Billed as ‘piano music from the Arab world’, Tuesday evening’s concert included pieces by composers from Algeria (Salim Dada), Syria (Dia Succari, Amer Ali), Lebanon (Zad Moultaka), Israel (Paul Ben-Haim), Egypt (Mohammed Fairouz), Morocco (Nabil Benabdeljalil), and, as an encore piece, Turkey (Fazıl Say), many of them training at conservatoires in Western Europe. The surprise here was not so much the fusion of ‘Eastern’ and ‘Western’ musical forms, but the fusion of eras. With the exception of Succari and Ben-Haim all of the composers were born in the latter half of the 20th century, and yet the ‘Western’ influences on the music were largely from 80 years or more earlier, and one could hear echoes of Chopin, Liszt, Fauré and the French Impressionists in many of the works presented. The pieces were also full of Middle Eastern musical tropes. Interpreting Arabic maqamat (modes) on a pianoforte is a challenging task, as the quarter-tones inherent in the music – easily singable, or playable on a stringed instrument – are impossible on a piano that is tuned in fixed semitones, but the use of pentatonic patterns, and the classic intervals at the top of the harmonic minor scale were all present, along with unusual rhythmic patterns based on 7 and 10 beats. Some of the pieces also involved imitation of stringed instruments (such as the Turkish saz) by Benabdallah using string piano techniques – pressing on the piano strings with a hand while playing them to produce a more muted and ‘bent note’ sound.

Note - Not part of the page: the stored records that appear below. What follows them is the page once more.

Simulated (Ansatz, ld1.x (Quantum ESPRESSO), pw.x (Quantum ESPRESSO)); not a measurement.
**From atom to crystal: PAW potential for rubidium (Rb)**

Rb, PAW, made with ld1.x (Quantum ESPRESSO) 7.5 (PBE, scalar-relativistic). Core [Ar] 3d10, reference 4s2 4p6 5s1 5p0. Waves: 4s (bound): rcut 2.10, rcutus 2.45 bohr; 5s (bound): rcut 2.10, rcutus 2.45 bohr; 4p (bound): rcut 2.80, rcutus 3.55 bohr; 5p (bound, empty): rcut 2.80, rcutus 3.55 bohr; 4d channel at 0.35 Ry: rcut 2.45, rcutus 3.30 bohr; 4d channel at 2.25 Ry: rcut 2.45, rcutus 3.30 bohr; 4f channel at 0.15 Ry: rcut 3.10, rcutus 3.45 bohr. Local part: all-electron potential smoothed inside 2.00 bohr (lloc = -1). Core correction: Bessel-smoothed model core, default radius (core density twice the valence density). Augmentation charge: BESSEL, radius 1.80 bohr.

The pieces were, within these overall frames of reference, full of variety and delight. The empty unison beginning of Dada’s Aurore de Djurdjura was atmospheric and contrasted well with the busier, more rhythmic Danse Zaydan from the same suite. A fluid grace was inherent in Succari’s Samah and Danse de Leila, that put one in mind of Debussy. Amer Ali is a self-taught composer in his 30s, and his 2012 work Tableau, while containing hints of Ravel, is nonetheless a tour de force of pyrotechnic piano writing, and proved, in terms of a demonstration of Benabdallah’s virtuosity at the instrument, to be the shape of things to come, as he subsequently tackled the rapid-fire Lisztian fistfuls of notes of Ben-Haim’s Toccata and Benabdeljalil’s Raqsa with equally ferocious concentration, energy and accuracy.
“…his Moroccan/Hungarian heritage made him the ideal champion for these crossover works”
Perhaps the most fascinating of the pieces were three movements from Zad Moultaka’s 2002 work Zàrani, based on Andalusian muwashshahs; here was a soundworld of percussive ‘growls’ from the bottom end of the keyboard, finger-stopped notes, relentless ostinati, busy rhythmic figures, notes decorated with runs, fearsome contrapuntal deluges and full use of the whole span of the piano.
It wasn’t all fireworks, though, and tender moments were beautifully outlined in the diaphanous Pastorale from Ben-Haim’s Op. 34 and the 1992 Nocturne by Benabdeljalil.
The final piece of the programme was Saint-Saëns’ Op. 89 Africa, a work inspired by the composer’s visit to Egypt originally for piano and orchestra, but arranged by Benabdallah for solo piano. To be honest, apart from its incorporation of pentatonic material, there are few obvious 19th century ‘Arabic’ flourishes in the work, and listeners of the period might not have been transported to the Cairo of their imaginations, but it’s a colourful, moody piece full of industrious counterpoint, and the astonishing workout provided by Benabdallah’s transcription (which pulled in much of the orchestration as well as the original solo piano part) once again demonstrated the excellence of his keyboard technique.
“Who are these bold people?” Benabdallah quipped in reference to the audience who had taken a chance on this eclectic music. The answer was clear at the close of the concert: people who had enjoyed a new, thought-provoking, delightful, and, above all, brilliantly played programme.